The Mormon church is being taken to the Human Rights Tribunal over a claim that its use of covenants on properties in Hamilton is discriminatory.
The four-day hearing will begin on November 28 after being postponed during the 2021 lockdown.
The complaint was lodged by Rā Puriri, who has campaigned against the church’s management of the Temple View site since the Church College secondary school was closed down in 2009.
The church and Paul Coward, who was the project director of the Temple View development from 2013-18, are named as the two defendants.
Documents show the church placed covenants on some of the houses it owned on Tuhikaramea Road, near the Hamilton Temple, which is due to be rededicated in October.

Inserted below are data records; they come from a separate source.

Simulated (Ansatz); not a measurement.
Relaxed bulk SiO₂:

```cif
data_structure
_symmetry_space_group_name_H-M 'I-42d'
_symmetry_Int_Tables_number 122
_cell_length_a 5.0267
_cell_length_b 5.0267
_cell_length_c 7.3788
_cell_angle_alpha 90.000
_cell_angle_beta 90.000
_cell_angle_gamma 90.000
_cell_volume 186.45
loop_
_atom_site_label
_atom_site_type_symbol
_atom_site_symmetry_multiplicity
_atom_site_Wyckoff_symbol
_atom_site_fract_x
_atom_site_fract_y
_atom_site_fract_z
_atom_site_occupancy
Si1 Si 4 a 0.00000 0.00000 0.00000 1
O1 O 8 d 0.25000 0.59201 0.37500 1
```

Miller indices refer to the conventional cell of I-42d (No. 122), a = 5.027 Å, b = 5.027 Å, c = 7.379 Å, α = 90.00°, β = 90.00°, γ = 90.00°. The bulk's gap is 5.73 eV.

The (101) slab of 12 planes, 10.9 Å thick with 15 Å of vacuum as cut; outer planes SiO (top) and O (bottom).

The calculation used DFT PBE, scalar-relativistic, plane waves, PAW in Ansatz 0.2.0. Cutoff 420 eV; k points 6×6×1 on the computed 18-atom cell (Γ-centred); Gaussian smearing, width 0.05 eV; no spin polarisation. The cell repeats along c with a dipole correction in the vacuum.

Express permission from the church
According to the covenants, buyers would not be allowed to rent the property out, work from home, file any complaints against the church, oppose any further developments or have non-immediate family stay, without express permission from the church.
It also lists a $50,000 penalty if any of the covenants are breached.
This, Puriri alleges, constitutes unlawful discrimination on the basis of religious belief or ethical belief, since only members of the church would find the terms acceptable.
Puriri now lives in Raglan and is running for mayor of the Waikato district council in October. He told BusinessDesk: “Just having them review the issue is huge. People can get an opinion separate from mine. People can ask questions to get information freely.
“It’s sad that any institution, particularly a church that follows Jesus, has to be coerced into behaving like Jesus. They’re not practising what they preach.
“I’m grateful we have institutions in this country that are willing to take this on.
In an unsworn affidavit from February, Coward said: “There is absolutely no basis for these allegations. Neither I nor anyone else involved in the Temple View development have used covenants in this way or otherwise profiled or discriminated against potential buyers.
“There is a clear explanation for the existence of different covenants applicable to different stages of the Temple View development. This explanation is confirmed by the public record and has nothing to do with discrimination, buyer profiling, or anything else alleged by Rā.”
A spokesperson for The Church of Jesus Christ of Latter-day Saints said: “The church does not comment on pending legal proceedings out of respect for the process and to protect the privacy of all individuals involved, among other reasons.”
Unresolved mediation
Puriri and the church originally went to mediation on this issue with the Human Rights Commission in July 2020. This was unresolved, so Puriri filed a complaint with the Human Rights Tribunal in September 2020.
The college was formally closed in 2009, with students and some teachers dispersed into other local schools.
The 86-hectare site is still owned by the church and sits ready for further development, with a number of residences already built.
Despite the college’s motto of ‘Build for Eternity’, large sections of the school were bulldozed, with a plan to build residential units instead on the site estimated to be worth $122 million.
In the 1950s, Māori and Pacific Islander church members, including Puriri’s parents, spent years building the school and temple, reportedly for just $1 a week.
The temple, which was the first to be built in the southern hemisphere, currently serves all believers in New Zealand.
Mormons consider each temple to be the most sacred place of worship on earth. Their primary purpose is to conduct sacred ceremonies such as marriages and proxy baptisms “on behalf of deceased ancestors who did not have the opportunity to be baptised while living”.
Only those with a ‘temple recommend’ are able to enter. Those seeking a recommendation must answer a set of questions devised by the First Presidency of the Church.
Among the questions are: “Do you sustain the local leaders of the church?” and “Are you a full tithe payer?”